After weeks of desperate negotiations to try to save Cleveland Bridge, time has finally run out for the firm and its workers as it was confirmed that the Yarm Road site will close for good.

The Administrators who have been seaching for a new owner said they had run out of options, saying: "Assurances required from the buyer to confirm their ability to proceed have not been received. Whilst the Administrators will keep this dialogue open, they must prepare for the prospect that the business will cease to trade following completion of final production in week commencing 20 September 2021."

They went on: "With no current viable offers remaining to take the business on, we must now prepare for a property and asset sale. Regrettably, production will finally end on site later this month. Our specialist employment team will continue to work closely with the staff."

The Northern Echo understands that workers were told at a meeting this afternoon that the final lifeline, a bidder who had stayed the course and might have saved at least part of the company has now pulled out.

A letter seen by The Echo tells workers in seven shattering words "we do not have a proceedable offer".

The letter - which seems to be from the union - goes on to say there is interest in the building, but not the production facility.

"We are not in a position to complete on an offer. Not received proof of funds

"Due to this we are looking at a wind down of production. We would need to make the  majority of the staff redundant. We do not know the exact date production will cease."

It said the next meeting was planned  for September 19th.

The brutal truth is that there is no-one left to turn to and the 153 staff left on its books will lose their jobs.

Some will go very soon, probably those on furlough first, but The Echo understands that the business as a whole will fold completely before the end of the month - the last heartbreaking chapter of almost 150 years leading the world in landmark structures.

Read more: Two bids on the table

Only a couple of weeks ago we reported that there were two bids left on the table and that administrators were battling to get the best deal. It seemed that there was hope because at least someone was staying the course and putting their money forward.

But then as time went on and there was no word we started to fear the worst and The Echo reported that two earlier bidders had pulled out and were no longer part of the discussions. One was believed to be a hugely experienced bridge-builder from America and the other a British-based investment group.

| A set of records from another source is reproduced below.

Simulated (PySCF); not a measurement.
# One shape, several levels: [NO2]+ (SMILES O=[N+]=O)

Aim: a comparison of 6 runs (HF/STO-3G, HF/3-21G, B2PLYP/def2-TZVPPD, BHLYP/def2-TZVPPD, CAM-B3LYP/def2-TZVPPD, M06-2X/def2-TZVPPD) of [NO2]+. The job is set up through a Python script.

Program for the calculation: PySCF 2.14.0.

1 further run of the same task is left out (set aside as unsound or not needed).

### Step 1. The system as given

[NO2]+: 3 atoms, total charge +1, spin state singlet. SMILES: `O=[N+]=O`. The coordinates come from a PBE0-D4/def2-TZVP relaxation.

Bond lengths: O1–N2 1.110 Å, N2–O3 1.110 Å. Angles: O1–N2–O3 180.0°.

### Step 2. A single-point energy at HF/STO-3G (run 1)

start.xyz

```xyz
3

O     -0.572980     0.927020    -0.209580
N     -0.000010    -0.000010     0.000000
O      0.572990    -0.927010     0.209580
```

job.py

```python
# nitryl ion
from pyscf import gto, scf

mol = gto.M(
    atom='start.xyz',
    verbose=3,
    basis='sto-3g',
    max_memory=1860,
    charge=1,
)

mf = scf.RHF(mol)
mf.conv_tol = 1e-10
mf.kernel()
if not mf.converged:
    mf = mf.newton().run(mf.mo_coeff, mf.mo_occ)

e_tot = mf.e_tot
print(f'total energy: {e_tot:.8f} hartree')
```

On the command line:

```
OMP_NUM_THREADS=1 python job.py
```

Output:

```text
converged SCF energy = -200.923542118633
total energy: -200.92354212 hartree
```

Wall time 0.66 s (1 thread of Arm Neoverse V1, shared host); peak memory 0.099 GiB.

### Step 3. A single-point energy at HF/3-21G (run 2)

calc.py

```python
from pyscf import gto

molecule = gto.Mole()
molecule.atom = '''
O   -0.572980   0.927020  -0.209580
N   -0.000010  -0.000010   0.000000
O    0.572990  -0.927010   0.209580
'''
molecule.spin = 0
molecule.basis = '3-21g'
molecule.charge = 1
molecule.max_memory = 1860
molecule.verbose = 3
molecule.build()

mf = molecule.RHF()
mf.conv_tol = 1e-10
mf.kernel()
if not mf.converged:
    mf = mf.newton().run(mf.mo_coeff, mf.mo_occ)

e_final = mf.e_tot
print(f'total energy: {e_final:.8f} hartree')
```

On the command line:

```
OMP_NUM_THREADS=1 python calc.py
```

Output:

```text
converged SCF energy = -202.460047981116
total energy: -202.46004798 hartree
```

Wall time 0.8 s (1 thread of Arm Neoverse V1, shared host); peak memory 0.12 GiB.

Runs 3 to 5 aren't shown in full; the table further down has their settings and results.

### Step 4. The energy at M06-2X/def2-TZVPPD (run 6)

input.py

Read more:  Uncertainty grows over future of site

We said then that it was unclear what any potential buyer remaining would do - would they want it all or would the assets have to be split, but if there is one remaining bid at least that gave us something - which was better than nothing.

Now our biggest fear has come true. A crushing blow for workers and a bleak future for the vast site where so many careers and reputations were built and where hundreds of familes placed their trust and their livelihoods.